We conclude that the district court did not err in dismissing Jones’s bad-faith
claims. Because Jones did not argue in the district court that State Farm had
wrongfully withheld prejudgment interest by limiting its total payout to the policy
limits (despite arguing on appeal that State Farm did so in violation of Colo. Rev.
Stat. § 5-12-102), we treat her appellate claim to that effect as waived. Additionally,
11
we agree with the district court that the Colorado statute of limitations did not bar
Jones’s claim for uninsured-motorist benefits. In view of these two rulings, the
parties’ remaining issues are moot.
A. Whether the Colorado Statute of Limitations Barred Jones’s Claims
Against State Farm for Uninsured-Motorist Benefits
We begin with a threshold question: Does Colorado law bar as untimely
Jones’s claim for uninsured-motorist benefits against State Farm? It does not.
We review de novo the questions of whether a court applied the proper statute
of limitations and when the applicable statute of limitations began to run. Nelson v.
State Farm Mut. Auto. Ins. Co.,
419 F.3d 1117, 1119 (10th Cir. 2005). The Colorado
legislature has provided limitations periods in which insureds must file uninsured-
motorist claims:
An action or arbitration of an “uninsured motorist” insurance claim, as
defined in sections 10-4-609 and 10-4-610, C.R.S., shall be commenced
or demanded by arbitration demand within three years after the cause of
action accrues; except that, if the underlying bodily injury liability
claim against the uninsured motorist is preserved by commencing an
action against the uninsured motorist within the time limit specified in
sections 13-80-101(1)(n) and 13-80-102(1)(d), then an action or
arbitration of an uninsured motorist claim shall be timely if such action
is commenced or such arbitration is demanded within two years after the
insured knows that the particular tortfeasor is not covered by any
applicable insurance. In no event shall the insured have less than three
years after the cause of action accrues within which to commence such
action or demand arbitration.
Colo. Rev. Stat. § 13-80-107.5(1)(a). Under this statute, an insured is guaranteed a
minimum of three years from the date of an accident to file an uninsured-motorist
claim.
Id. And if the insured sues the tortfeasor within the three-year limitations
12
period for the tort suit, the insured may—in one circumstance—extend the three-year
limitations period to sue the insurer for uninsured-motorist benefits.
Id. That
circumstance is when the insured does not “know” that the tortfeasor was uninsured
until more than a year after the accident. Id.; see Pham v. State Farm Auto. Ins. Co.,
296 P.3d 1038, 1043 (Colo. 2013) (explaining that, in an underinsured-motorist case,
“the language of the statute itself clearly and unambiguously conditions the two-year
limitations period applicable to uninsured motorist claims on the insured’s awareness
of the tortfeasor’s lack of any applicable liability insurance whatsoever” (emphasis
omitted)).
The Colorado Court of Appeals has illustrated how this statute of limitations
runs by providing three possible scenarios:
Scenario A . . . :
Car accident occurs and claim accrues January 31, 2004
By February 4, 2004, plaintiff learns driver is uninsured
Plaintiff files suit against both driver and insurer on January 4, 2007
Suit against insurer is timely because it was brought within three years after
cause of action accrued. Grace period to sue insurer is not relevant.
Scenario B:
Car accident occurs and claim accrues August 2, 1997
Plaintiff files suit against driver August 2, 1999 (within limitations period,
which would expire August 2, 2000 under section 13-80-101(1)(n))

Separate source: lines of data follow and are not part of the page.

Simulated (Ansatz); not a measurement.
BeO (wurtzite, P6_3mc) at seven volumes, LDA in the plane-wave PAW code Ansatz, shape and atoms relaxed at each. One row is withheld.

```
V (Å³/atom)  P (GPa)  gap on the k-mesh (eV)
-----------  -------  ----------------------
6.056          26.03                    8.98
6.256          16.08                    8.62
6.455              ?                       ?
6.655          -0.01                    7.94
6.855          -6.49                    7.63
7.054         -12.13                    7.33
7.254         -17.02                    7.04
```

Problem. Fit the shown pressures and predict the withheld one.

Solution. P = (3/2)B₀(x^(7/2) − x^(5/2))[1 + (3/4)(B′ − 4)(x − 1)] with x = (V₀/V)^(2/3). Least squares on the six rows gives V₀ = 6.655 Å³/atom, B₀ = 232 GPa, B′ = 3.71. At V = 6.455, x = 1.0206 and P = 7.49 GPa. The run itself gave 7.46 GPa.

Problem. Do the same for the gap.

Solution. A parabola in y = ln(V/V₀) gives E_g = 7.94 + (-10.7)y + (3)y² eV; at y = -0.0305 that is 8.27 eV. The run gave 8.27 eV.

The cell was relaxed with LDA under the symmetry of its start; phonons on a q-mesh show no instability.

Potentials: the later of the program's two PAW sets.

Plaintiff learns driver is uninsured September 2, 1999
Plaintiff files suit against insurer August 2, 2001
13
Suit against insurer is timely because, under second clause of section
13-80-107.5(1)(a), plaintiff properly preserved claim against driver, and
grace period extends limitations period to two years after plaintiff learned
driver was uninsured.
Scenario C . . . :
Car accident occurs and claim accrues on August 2, 1997
Plaintiff learns uninsured status July 13, 1998
Plaintiff sues driver July 26, 2000
Plaintiff sues insurer April 9, 2001
Plaintiff has no less than three years after claim accrual to sue insurer (i.e.,
by August 2, 2000). Grace period of second clause of section 13-80-
107.5(1)(a) does not apply, because it would expire on July 13, 2000, which
is [before the] three-year limitations cut-off (August 2, 2000). Grace period
cannot be used to shorten time to sue insurer, and thus it does not alter
three-year limitations period.
Suit against insurer is untimely because it was filed outside three-year
limitations period, and under these facts, grace period would not extend that
limitations period.
Rider v. State Farm Mut. Auto. Ins. Co.,
205 P.3d 519, 523 (Colo. App. 2009).
The question here is which scenario fits Jones. How we answer that question
depends on what it means for the insured to know that the tortfeasor is uninsured.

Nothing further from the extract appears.